Last Friday, the FTC announced an agenda for its upcoming workshop, “Big Data: A Tool for Inclusion or Exclusion?” which will take place on Monday, Sept. 15, starting at 8:00 a.m. As we’ve previously reported, the workshop will build on recent efforts by the FTC and other government agencies to understand how new technologies affect the economy, government, and society, and the implications on individual privacy. In particular, while there has been much recognition for the value of big data in revolutionizing consumer services and generally enabling “non‐obvious, unexpectedly powerful uses” of information, there has been parallel focus on the extent to which practices and outcomes facilitated by big-data analytics could have discriminatory effects on protected communities.
The workshop will explore the use of big data and its impact on consumers, including low-income and underserved consumers, and will host the following panel discussions:
- Assessing the Current Environment. Examine current uses of big data in various contexts and how these uses impact consumers.
- What’s on the Horizon with Big Data? Explore potential uses of big data and possible benefits and harms for particular populations of consumers.
- Surveying the Legal Landscape. Review anti-discrimination and consumer-protection laws and discuss how they may apply to the use of big data, and whether there may be gaps in the law.
- Mapping the Path Forward. Consider best practices for the use of big data to protect consumers.

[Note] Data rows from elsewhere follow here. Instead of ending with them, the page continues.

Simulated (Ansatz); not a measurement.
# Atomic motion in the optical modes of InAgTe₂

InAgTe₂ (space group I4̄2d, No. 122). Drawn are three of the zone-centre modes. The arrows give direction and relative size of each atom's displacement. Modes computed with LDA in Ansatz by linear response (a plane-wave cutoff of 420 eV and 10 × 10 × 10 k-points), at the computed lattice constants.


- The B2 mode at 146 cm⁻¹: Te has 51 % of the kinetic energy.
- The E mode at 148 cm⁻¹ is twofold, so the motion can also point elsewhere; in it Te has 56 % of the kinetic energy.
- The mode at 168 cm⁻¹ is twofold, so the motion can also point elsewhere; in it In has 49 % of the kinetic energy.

The FTC hopes that the workshop will build on the dialogue raised in its Spring Privacy Seminar Series held from February through May, which addressed mobile-device tracking, data brokers and predictive scoring, and consumer generated and controlled health data. The workshop will convene academic experts, business representatives, industry leaders, and consumer advocates, and will be open to the general public. In advance of the workshop, the FTC has invited the public to file comments, reports, and original research on the proposed topics. The deadline to submit pre-workshop comments is August 15. Following the workshop on September 15, the comment period will remain open until October 15.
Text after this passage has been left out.